Amid many characterizations of the conference as a potential “yawner,” U.S. stock indexes have hit record highs and derivatives markets are shrugging it off, although bond markets have been a bit more volatile.

Meanwhile, tapering views may be evolving due to the Delta variant with Dallas Federal Reserve President Robert Kaplan saying last week he may need to adjust his call for reducing asset purchases this fall.

Even when tapering does start, some say the Fed is unlikely to generate a "taper tantrum" here similar to 2013 when Fed chief Ben Bernanke told lawmakers the central bank could slow its pace of asset purchases, sending yields sharply higher.

Goldman Sachs in a research note estimates the magnitude of moves versus 2013 “is likely to be smaller” given how well-telegraphed the policy change is likely to be.

Powell in July edged closer to unveiling plans to taper, going so far as to describe the Fed’s July gathering as the “talking-about talking-about meeting.”

“We were always in the nothing-burger camp and at this point we think that ... the Fed has talked about tapering for quite some time and so if you aren’t expecting it you live under a rock,” said Jack Janasiewicz, portfolio manager at Natixis Investment Managers Solutions.

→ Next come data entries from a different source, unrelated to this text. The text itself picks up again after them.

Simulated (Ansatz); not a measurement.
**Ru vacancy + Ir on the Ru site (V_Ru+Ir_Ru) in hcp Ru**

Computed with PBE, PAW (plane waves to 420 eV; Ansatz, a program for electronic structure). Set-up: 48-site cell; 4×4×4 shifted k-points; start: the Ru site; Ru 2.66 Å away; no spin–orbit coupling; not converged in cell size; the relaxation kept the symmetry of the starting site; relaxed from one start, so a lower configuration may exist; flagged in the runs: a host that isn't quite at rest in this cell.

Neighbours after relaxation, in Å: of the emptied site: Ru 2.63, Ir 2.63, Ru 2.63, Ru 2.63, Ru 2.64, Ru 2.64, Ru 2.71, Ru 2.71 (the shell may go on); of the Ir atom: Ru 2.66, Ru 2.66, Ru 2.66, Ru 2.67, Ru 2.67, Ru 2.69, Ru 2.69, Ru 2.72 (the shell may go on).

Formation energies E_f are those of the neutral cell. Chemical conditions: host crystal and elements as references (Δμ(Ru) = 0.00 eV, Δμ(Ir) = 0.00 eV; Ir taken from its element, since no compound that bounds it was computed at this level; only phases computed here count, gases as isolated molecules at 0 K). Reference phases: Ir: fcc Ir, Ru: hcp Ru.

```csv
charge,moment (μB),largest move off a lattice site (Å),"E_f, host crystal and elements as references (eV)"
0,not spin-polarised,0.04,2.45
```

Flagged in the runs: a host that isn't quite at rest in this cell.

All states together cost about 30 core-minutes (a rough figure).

At a time when gyrations in the foreign exchange market are particularly muted - the Deutsche Bank FX Volatility Index is near historical lows - traders do not see Powell shattering the calm. “Currency markets are overwhelmingly positioned for a snoozer,” said Karl Schamotta, chief market strategist at Cambridge Global Payments in Toronto.

Activity in the U.S. equity options market is similarly nonchalant, with traders largely looking past the Jackson Hole event, Susquehanna International Group’s Chris Murphy said in a note.

S&P 500 options are currently pricing in a one-day move of about 0.6% on Friday, according to Matt Amberson of analytics firm ORATS, about the same as the 0.63% move the S&P 500 has logged on average on the day the Jackson Hole symposium heard from the Fed chief, a Reuters analysis showed.

In the bond market, the ICE BofA MOVE Index, which tracks traders’ expectations of swings in the Treasury market, was just a little higher than its 5-year average. Yields moved higher on Wednesday, although that was partly ascribed to low liquidity.

Jason England, a global bonds portfolio manager at Janus Henderson Investors, sees thinly traded Treasuries remaining range-bound.

“Until you get some more of that data and get closer to any firm views on tapering from the consensus on the (Federal Open Market Committee), you’re not going see much shocks in Treasuries,” he said.

Tim Murray, a capital market strategist at T. Rowe Price, said his positioning of being slightly underweight in equities reflects concerns over elevated valuations in most asset classes, slowing growth and waning stimulus.

“Within equities, we are tilted towards value ... if there’s a negative surprise and rates do go down you’ll want to have fixed income in that case so we benefit from a slight overweight there,” he said.

Charlie McElligott, a cross-asset strategist at Nomura, cautioned in a note on Wednesday that the Fed event also coincides with a large-scale expiration of Treasury options on Friday, indicating the potential for heightened moves in the Treasuries market.

“Powell will have to say something at Jackson Hole,” said Thomas Costerg, senior economist at Pictet Wealth Management. “We have heard the views of regional Fed governors and people want to hear what Powell thinks.” (Reporting by Karen Pierog in Chicago and Saqib Ahmed in New York Additional reporting by Megan Davies in New York and Sujata Rao-Coverley in London Editing by Megan Davies and Matthew Lewis)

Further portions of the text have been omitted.